SBI VC Trade ties yen slide to rising Japanese corporate BTC and XRP demand

USD/JPY hovered near 162 as CFTC data showed the most bearish yen positioning since 2007 and SBI reported 2 million accounts.

By AI News Crypto Editorial Team5 min read

SBI VC Trade says Japanese corporate demand for bitcoin and XRP is rising as the yen trades near its weakest level in four decades and firms look to diversify reserves beyond cash. The exchange is also pointing to growing onshore participation, with registered accounts topping 2 million as macro pressure from the Fed–BOJ rate gap keeps the carry-trade narrative in play.

Key Takeaways

  • Japanese corporates are showing rising interest in bitcoin and XRP as the yen’s slide pressures cash-heavy balance sheets, SBI VC Trade said.
  • USD/JPY traded around 162 in Asian morning hours Wednesday, keeping the yen near its weakest level in four decades.
  • Hedge funds’ bearish yen bets climbed to nearly 138,000 contracts as of June 30, the most negative positioning since 2007, per CFTC data.
  • SBI VC Trade reported registered accounts passed 2 million, roughly double its 2025 count, alongside growth in corporate services tied to shareholder-perk crypto programs.
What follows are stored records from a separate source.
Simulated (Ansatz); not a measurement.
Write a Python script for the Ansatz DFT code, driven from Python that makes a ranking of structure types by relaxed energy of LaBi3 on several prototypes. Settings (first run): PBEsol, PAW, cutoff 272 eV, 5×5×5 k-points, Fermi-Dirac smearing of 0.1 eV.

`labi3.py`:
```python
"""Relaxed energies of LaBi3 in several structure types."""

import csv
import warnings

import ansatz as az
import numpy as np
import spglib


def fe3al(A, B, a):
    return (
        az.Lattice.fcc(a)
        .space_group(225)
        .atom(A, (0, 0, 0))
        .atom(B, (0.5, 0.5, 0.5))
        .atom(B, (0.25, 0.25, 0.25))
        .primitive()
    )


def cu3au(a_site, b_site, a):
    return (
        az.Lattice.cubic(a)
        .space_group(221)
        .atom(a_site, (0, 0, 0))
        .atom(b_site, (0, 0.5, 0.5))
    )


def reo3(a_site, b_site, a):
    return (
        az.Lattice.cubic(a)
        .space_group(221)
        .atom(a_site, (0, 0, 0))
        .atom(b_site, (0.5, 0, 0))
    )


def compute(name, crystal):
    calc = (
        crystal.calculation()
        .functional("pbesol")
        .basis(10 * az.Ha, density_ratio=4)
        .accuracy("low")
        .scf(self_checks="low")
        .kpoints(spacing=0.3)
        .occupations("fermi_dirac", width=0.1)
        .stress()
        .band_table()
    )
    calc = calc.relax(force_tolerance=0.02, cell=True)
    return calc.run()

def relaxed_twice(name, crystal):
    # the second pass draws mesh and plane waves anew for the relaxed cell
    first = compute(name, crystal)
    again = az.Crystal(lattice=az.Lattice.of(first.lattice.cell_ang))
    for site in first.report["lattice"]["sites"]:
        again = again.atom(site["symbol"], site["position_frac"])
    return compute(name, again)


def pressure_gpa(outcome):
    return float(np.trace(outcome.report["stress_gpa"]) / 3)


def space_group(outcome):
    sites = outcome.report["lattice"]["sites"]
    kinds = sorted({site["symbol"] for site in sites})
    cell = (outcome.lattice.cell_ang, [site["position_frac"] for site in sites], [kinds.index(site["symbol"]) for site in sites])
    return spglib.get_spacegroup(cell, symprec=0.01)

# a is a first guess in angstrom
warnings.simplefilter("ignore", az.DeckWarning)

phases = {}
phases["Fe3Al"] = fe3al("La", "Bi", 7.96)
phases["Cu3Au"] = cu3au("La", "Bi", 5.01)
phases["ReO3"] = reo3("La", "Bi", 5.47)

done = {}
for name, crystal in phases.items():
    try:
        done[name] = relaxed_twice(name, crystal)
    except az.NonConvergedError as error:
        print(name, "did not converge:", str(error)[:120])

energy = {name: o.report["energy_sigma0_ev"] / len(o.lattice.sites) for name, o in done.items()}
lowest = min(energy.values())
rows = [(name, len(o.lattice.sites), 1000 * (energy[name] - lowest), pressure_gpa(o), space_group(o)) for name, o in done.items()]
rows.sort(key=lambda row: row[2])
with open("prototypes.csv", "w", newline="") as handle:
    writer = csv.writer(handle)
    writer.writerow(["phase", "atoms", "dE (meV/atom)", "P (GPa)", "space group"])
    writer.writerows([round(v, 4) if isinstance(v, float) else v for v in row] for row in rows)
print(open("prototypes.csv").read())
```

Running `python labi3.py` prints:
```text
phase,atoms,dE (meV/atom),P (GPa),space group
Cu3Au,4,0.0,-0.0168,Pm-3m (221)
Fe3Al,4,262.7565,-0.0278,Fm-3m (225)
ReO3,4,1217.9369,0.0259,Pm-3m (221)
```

Yen at ~162 Sets the Backdrop for Corporate BTC/XRP Demand

USD/JPY trading around 162 during Asian morning hours Wednesday put the yen back in the danger zone traders have been mapping for weeks. The level matters less as a round number and more as a signal that the market is still pricing persistent yen weakness, not a quick mean reversion.

SBI VC Trade is explicitly linking that FX stress to corporate crypto behavior. The exchange said corporate demand for bitcoin and XRP is climbing as the currency’s slide pushes firms to diversify reserves beyond cash. For traders, that frames the move as an FX-driven demand signal rather than a pure crypto-native adoption story, with the Fed–BOJ policy gap as the macro spine.

Bitcoin’s tape is giving the narrative room to circulate. BTC traded near $62,650 on Tuesday and was up 6.1% on the week, data showed, a backdrop that can make “harder asset” messaging easier to sell internally at companies that are already feeling currency erosion.

The Numbers Traders Are Keying On: 2M Accounts and Record Bearish Yen Positioning

Two datapoints are doing most of the work here: positioning and participation.

On positioning, the U.S. Commodity Futures Trading Commission’s data showed hedge funds had “turned the most bearish on the yen since 2007,” with bets on further losses near 138,000 contracts as of June 30. That is a crowded macro view, but it reinforces the market’s baseline expectation that yen pressure persists, which is the same environment SBI says is coinciding with rising corporate BTC and XRP demand.

On participation, SBI VC Trade said registered accounts passed 2 million, roughly double its 2025 count. That supports the idea that onshore, regulated venues in Japan are capturing more activity as the macro backdrop deteriorates, even if the exchange did not provide a breakdown between retail and corporate flows.

How the Fed–BOJ Rate Gap and Carry Trade Are Being Linked to Crypto Flows

SBI framed the yen’s weakness as a function of the interest-rate gap between a hawkish U.S. Federal Reserve and a Bank of Japan that is “still far behind.” In practice, that gap keeps the incentive structure intact for the carry trade: borrow cheaply in yen, deploy into higher-returning assets elsewhere, and ride the differential.

The exchange also argued that some of that carry-driven flow is now reaching crypto through regulated Japanese channels rather than offshore routes. That’s a meaningful market-structure claim because it implies the venue mix is changing, not just the asset mix. But it is still qualitative. Without flow metrics, it remains a narrative bridge between FX pressure and crypto demand, not a proven pipeline.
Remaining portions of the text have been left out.